Vietnam needs US$2 billion to modernise ships
Viet Nam will need at least US$2 billion until 2020 to modernise its fleet of vessels, Deputy Head of Viet Nam Maritime Administration Bui Thien Thu has said.
The fund is expected to increase the fleet's market share; however, it cannot depend on the state budget, which is in a difficult situation, Thu noted.
The maritime restructuring project 2020, which has been approved by the Ministry of Transport, considers sea transport as the key part of maritime services, as it can offer low-cost, high-quality services.
"The government has allowed "socialisation," [which mobilises capital from various economic sectors], for developing the maritime sector. We can invite foreign organisations, businesses, and individuals to make capital investments," Thu remarked.

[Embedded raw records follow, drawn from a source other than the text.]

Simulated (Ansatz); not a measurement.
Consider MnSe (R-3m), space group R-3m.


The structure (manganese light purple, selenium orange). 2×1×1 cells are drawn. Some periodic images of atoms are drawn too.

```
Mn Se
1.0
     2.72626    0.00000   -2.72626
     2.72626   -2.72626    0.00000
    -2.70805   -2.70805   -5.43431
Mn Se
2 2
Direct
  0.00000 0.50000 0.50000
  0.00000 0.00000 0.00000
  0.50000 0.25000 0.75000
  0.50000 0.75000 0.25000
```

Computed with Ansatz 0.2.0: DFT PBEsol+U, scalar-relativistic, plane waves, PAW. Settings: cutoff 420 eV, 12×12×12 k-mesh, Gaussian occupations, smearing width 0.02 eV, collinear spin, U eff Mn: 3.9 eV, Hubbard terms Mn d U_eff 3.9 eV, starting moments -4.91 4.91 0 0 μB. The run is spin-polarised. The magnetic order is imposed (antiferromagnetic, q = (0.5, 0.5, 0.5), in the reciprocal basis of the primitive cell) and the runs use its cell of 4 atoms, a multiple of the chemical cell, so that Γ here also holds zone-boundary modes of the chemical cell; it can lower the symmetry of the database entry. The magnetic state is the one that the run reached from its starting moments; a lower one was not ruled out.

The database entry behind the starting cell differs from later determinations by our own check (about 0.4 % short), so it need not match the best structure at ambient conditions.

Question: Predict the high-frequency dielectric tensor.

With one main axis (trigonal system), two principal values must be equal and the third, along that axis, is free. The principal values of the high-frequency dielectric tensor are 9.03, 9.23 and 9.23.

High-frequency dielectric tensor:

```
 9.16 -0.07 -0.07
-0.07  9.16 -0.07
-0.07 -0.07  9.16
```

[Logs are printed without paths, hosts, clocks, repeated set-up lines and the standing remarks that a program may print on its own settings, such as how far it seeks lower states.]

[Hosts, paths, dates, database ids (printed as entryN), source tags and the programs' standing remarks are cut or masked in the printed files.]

"If we allow foreign investors to contribute capital rate up to 49 per cent, we will attract many sources of foreign capital to take part in the country's sea transport operation," he added.
Thu pointed out that businesses should strengthen coordination with producers, exporters and importers to seek transport contracts and regularly create closed logistics services.
"Our domestic fleet is weak. We have more than 1,800 vessels; however, most of them are small-tonnage vessels and the number of cargo ships and oil tankers is minimal," Thu observed.
The sector has some 600 businesses operating in the field of sea transport, of which, more than 500 are private and operating on a small scale, which account for one-fourth of the businesses' total capacity.
One of the disadvantages of the domestic fleet is its average age, which is high at nearly 18 years. A foreign fleet's average age is around 10.
In 2014, the Vietnamese fleets carried 98.5 million tonnes of goods, a slight increase of 0.13 per cent from the previous year. However, marine trade activities still face numerous difficulties and fierce competition. Domestic ships can currently undertake only 10-12 per cent of the import-export seaway transport market share.
Most of the ships are operating in Southeast Asia and Northeast Asia, while they have yet to set routes to countries in the EU and the US, the two major importers of goods from Viet Nam.
According to Deputy General Secretary of the Viet Nam Seafood Exporters and Producers (VASEP) Nguyen Hoai Nam, the seafood sector's products are mostly frozen, and therefore, they are exported by cold cargo ship and mainly by sea.
However, Nam noted, the country's cargo freight is rather high, as the domestic logistics fee is higher than that of countries such as Thailand, China, and Singapore. This has been posing difficulties for domestic export businesses.
As Viet Nam joins the ASEAN Economic Community as well as fulfills its commitments as a member of the World Trade Organisation, it will create more opportunities and challenges for domestic sea transport businesses.
The domestic sea transport business will need to make all efforts to develop its operations, especially in studying international regulations and normal transport practices in the region.
Long seaways face fierce competition in the market. It's necessary to restructure and maintain fleets in order to develop services when the world's sea transport market recovers.